In a study from Australia National University in 2017 lead researcher Professor Andrew Blakers said the short-term off-river pumped hydro energy storage (STORES) sites combined had a potential storage capacity of 67,000 Gigawatt-hours (GWh) – much more than the capacity required for a zero-emissions grid. “Australia needs only a tiny fraction of these sites for pumped hydro storage – about 450 GWh of storage – to support a 100 per cent renewable electricity system,” said Professor Blakers from the ANU Research School of Engineering.
Australian Sites
| State | Approximate sites | Approximate energy storage (GWh) | Head* (metres) | |
|---|---|---|---|---|
| NSW/ACT | 8,600 | 29,000 | 300 | |
| Victoria | 4,400 | 11,000 | 300 | |
| Tasmania | 2,050 | 6,000 | 300 | |
| Queensland | 1,770 | 7,000 | 300 | |
| South Australia | 185 | 500 | 300 | |
| Western Australia | 3,800 | 9,000 | 200 | |
| Northern Territory | 1,550 | 5,000 | 200 | |
| TOTAL | 22,000 | 67,000 |
Compressed Air Batteries
Compressed air storage works on a similar theme to pumped hydro, using times of low prices to “charge up” and store significant amounts of energy. Instead of using water, rare in remote areas, it compresses air in suitable caverns, the type that can be found in old mines. One company, Hydrostor’s has A-CAES technology and claims to be able to deliver vast amounts of storage – in the case of the Broken Hill project in Australia up to 1,500MWh – enough to supply the town for days or even weeks.
Hydrostor announced in Jan 2022 it had secured a preferred equity financing commitment of $US250 million from Goldman Sachs for over 1.1GW, 8.7GWh of Advanced Compressed Air Energy Storage (A-CAES) projects in Australia and California.
Heavy Blocks
Energy Vault is the first off the blocks and funded via a SPAC and plan to build made from recycled and locally sourced materials such as waste mining material blocks and use gravity / kinetic energy. Inspired by pumped hydro, but minimal capital cost and automation provides the operation.
Energy Vault completed mechanical construction of the first of its kind, grid-scale unit located in Switzerland (Ticino). This commercial-scale system a 1:4 scale pilot system built and operated in 2018, where all core technology elements were tested and validated. The CDU is connected to the Swiss national utility grid and is being utilized for continued testing and software commissioning.
Saltwater Redox Batteries
There have been announcements but unclear if they have progressed. Ewe Gasspeicher’ss GMBh battery, called brine4power, is based on a system developed by the Friedrich Schiller University in Jena, which uses saltwater electrolytes with recyclable polymers as the active molecules. Those materials, the team says, are far more environmentally friendly than the heavy metal/sulfuric acid mix that other redox flow electrolytes are often made of.

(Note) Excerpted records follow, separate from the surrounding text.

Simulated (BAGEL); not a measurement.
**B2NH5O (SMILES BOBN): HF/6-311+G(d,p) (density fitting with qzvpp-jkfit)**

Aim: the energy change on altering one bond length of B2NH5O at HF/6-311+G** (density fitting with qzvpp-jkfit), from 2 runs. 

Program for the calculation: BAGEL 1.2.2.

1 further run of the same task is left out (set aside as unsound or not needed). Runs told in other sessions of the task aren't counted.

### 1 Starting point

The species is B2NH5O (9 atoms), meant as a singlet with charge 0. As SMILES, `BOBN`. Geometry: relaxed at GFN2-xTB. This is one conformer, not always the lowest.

The brine4power system was to be set up in the Jemgum gas storage facility to make use of two huge underground salt caverns, which are currently used to store natural gas. Each of these cavities has a volume of 100,000 m3 (3.5 million cu ft), giving the battery a capacity of up to 700 MWh and output of up to 120 MW.
Ocean Pumped Hydro
Ocean Grazer has developed a proof of concept pumped hydro, modular that fits on and under the seafloor making it ideal for offshore windfarms. It uses a clean water reservoir and a bladder system with the pump / generator connecting the two. To store energy, the system pumps water from the rigid reservoirs into the flexible bladders on the seabed. Now the energy is stored as potential energy in the form of water under high pressure. When there is demand for power, water flows back from the flexible bladders to the low-pressure rigid reservoirs. Driving multiple hydro turbines to generate electricity.
They envisage these to be paired with each wind turbine and provide 80% efficiency.